In modern manufacturing, the production of casting parts with intricate geometries is increasingly common. To enhance productivity and improve the quality of these casting parts, I have conducted an in-depth study on robotic polishing systems capable of automatically recognizing complex shapes, thereby enabling more precise grinding. This research focuses on curved workpieces, such as turbine engine blades, which serve as prototypes for simulating the complex shapes found in casting parts. The goal is to develop a methodology that leverages point cloud data, CAD modeling, and offline programming to generate accurate polishing trajectories for automated systems.
The core of this study lies in the integration of 3D scanning, data processing, and robotic control. I designed an experimental system comprising an ABB robot, a Keyence laser profile scanner, an electric spindle with force feedback control, and a grinding wheel. The scanner uses blue laser light with a wavelength of 405 nm, offering a theoretical repeatability of 50 μm, while the grinding wheel has a diameter of 115 mm with 60-grit abrasive grains. This setup allows for high-precision data acquisition and force-constant polishing, which is crucial for maintaining consistency in finishing casting parts.
To begin, I collected point cloud data from a smooth, defect-free turbine blade workpiece, representing an ideal casting part. The scanning process involved mounting the laser scanner on the robot’s end-effector and moving it along a predefined path at a speed of 8 mm/s, with the scanner sampling at 62.5 kHz. The region of interest was selectively scanned to improve efficiency, as only specific areas of casting parts typically require polishing. The raw point cloud data, as shown in Figure 2(b) of the original study, consists of numerous 3D coordinates that capture the surface topography. However, this data often contains noise due to sensor limitations or environmental factors, necessitating filtering for reliable feature extraction.

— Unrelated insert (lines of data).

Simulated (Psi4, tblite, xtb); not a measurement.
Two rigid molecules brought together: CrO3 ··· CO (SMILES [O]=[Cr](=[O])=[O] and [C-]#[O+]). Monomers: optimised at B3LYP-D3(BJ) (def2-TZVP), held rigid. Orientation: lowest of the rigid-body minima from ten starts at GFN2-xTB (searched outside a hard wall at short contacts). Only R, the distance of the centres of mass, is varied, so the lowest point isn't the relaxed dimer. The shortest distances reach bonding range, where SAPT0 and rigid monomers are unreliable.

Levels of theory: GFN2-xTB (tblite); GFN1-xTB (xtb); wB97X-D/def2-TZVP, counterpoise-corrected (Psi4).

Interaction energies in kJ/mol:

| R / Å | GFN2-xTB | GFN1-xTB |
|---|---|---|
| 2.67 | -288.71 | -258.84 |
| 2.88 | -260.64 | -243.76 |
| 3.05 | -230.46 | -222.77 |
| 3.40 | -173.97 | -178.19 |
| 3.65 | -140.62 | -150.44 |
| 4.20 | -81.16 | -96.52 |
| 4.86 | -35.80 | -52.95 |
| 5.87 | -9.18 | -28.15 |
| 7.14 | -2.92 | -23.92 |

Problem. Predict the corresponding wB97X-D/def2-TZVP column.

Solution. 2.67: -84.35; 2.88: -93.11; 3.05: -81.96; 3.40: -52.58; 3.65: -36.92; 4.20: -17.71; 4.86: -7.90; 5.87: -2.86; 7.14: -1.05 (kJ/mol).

I applied Gaussian filtering to the point cloud data to reduce noise and enhance quality. This process involves smoothing each row and column of the data matrix separately. The Gaussian filter operates by convolving the data with a kernel derived from the Gaussian function, which is defined as:
$$G(x) = \frac{1}{\sqrt{2\pi\sigma^2}} e^{-\frac{x^2}{2\sigma^2}}$$
where $\sigma$ is the standard deviation controlling the smoothing intensity. For a 2D point cloud, the filtered value at a point $(x,y)$ is computed as:
$$I_f(x,y) = \sum_{i=-k}^{k} \sum_{j=-k}^{k} G(i,j) \cdot I(x+i, y+j)$$
where $I$ is the original intensity or height data, and $k$ determines the kernel size. After filtering, the point cloud becomes smoother, as illustrated in Figure 3, making it suitable as a template for comparison with defective casting parts. This template represents the nominal geometry of casting parts, against which deviations can be measured.
Next, I examined another turbine blade with simulated defects—specifically, two weld seams added via TIG welding to mimic excess material like burrs or flashes common in casting parts. One seam was straight, while the other was curved, representing arbitrary shape features. By comparing the point cloud data of this defective workpiece with the template, I extracted shape features such as weld height and width. The process involved using an octree search to find the 20 nearest points in the template for each point in the defective data. The covariance matrix for these points is calculated as:
$$C = \frac{1}{k} \sum_{i=1}^{k} (p_i – \bar{p})(p_i – \bar{p})^T$$
where $k=21$, $p_i$ are the point coordinates, and $\bar{p}$ is their mean. Through principal component analysis (PCA), the eigenvectors $v_j$ corresponding to eigenvalues $\lambda_j$ are derived, with the surface normal $\vec{N}$ given by the eigenvector of the smallest eigenvalue. For each point $q_i$ in the defective data, the deviation $E_i$ (representing feature height) is computed as:
$$E_i = (q_i – \bar{p}) \cdot \vec{N}$$
This deviation data, when projected onto the X-Y plane, reveals the distribution of weld heights, as shown in Figure 5. I summarized the extracted dimensions in tables to quantify the features. For instance, the weld widths and heights across different intervals are presented below:
| Weld ID | Width in Interval 1 (mm) | Width in Interval 2 (mm) | Width in Interval 3 (mm) |
|---|---|---|---|
| Weld 1 | 4.51 | 4.87 | 3.99 |
| Weld 2 | 4.92 | 4.61 | 3.72 |
| Weld ID | Height in Interval 1 (mm) | Height in Interval 2 (mm) | Height in Interval 3 (mm) |
|---|---|---|---|
| Weld 1 | 1.13 | 1.13 | 1.16 |
| Weld 2 | 1.03 | 1.09 | 1.07 |
These tables highlight the variability in shape features across casting parts, emphasizing the need for adaptive polishing strategies. The data shows that weld heights average around 1.1 mm, with widths varying between 3.7 mm and 4.9 mm, typical of irregularities in casting parts that require removal.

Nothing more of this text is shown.